Auckland's street signs will be changing colour - but a council organisation says it was too "trivial" a matter to consult the public over.
"To consult on something as trivial as this could easily cost hundreds of thousands of dollars," Auckland Transport chief operating officer Greg Edmonds said last night.
His comment came after Auckland Transport's communications team refused to give a full explanation for a decision to replace blue signs with green ones throughout three of the city's seven legacy council areas in coming years, at $180 a time.
That followed word that the decision was actually made late last month, just days after the team blamed a contractor for acting prematurely in changing two out of three blue signs at a Glendowie intersection to green, the colour used in the other four legacy council areas.
Spokesman Mark Hannan said on October 17 that "it is expected to be the middle of next year before a final decision is made".
But yesterday he disclosed that an "executive" decision was made on October 25 to go all green - although by gradual process. "It will be done slowly and over many years with no additional cost to ratepayers.
"When a blue sign reaches the end of its useful life - for instance due to vandalism, fading, rusting - it will be replaced by a green sign." He said 63 per cent of the city's signs were already green.
Mr Edmonds said both colours were safety approved by his organisation's traffic control committee.
Orakei Local Board chairwoman Desley Simpson said the decision was "typical Auckland Transport" and she was disappointed not to be consulted.

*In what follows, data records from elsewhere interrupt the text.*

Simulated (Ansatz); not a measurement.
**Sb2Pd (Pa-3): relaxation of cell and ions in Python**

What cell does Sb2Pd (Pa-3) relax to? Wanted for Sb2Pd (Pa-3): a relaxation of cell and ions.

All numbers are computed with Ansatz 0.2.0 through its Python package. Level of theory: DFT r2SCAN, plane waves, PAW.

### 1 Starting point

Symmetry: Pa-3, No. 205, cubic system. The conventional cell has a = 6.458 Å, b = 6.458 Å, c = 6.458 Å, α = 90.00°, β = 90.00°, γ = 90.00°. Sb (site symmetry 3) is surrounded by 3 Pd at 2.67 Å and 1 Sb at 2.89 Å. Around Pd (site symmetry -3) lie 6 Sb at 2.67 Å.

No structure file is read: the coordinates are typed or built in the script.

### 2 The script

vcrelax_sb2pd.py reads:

"There wouldn't be a day goes by that our officers don't field calls around issues with Auckland Transport and the difficulty local boards have is that AT is responsible through the governing body, not local boards," she said. "If it's cost-neutral, it's got to be based on a factual reason and I certainly haven't been made aware of it. Auckland Transport has to learn how to communicate better - they are spending ratepayers' money."
Auckland Transport chairman Lester Levy said the colour choice was a management decision.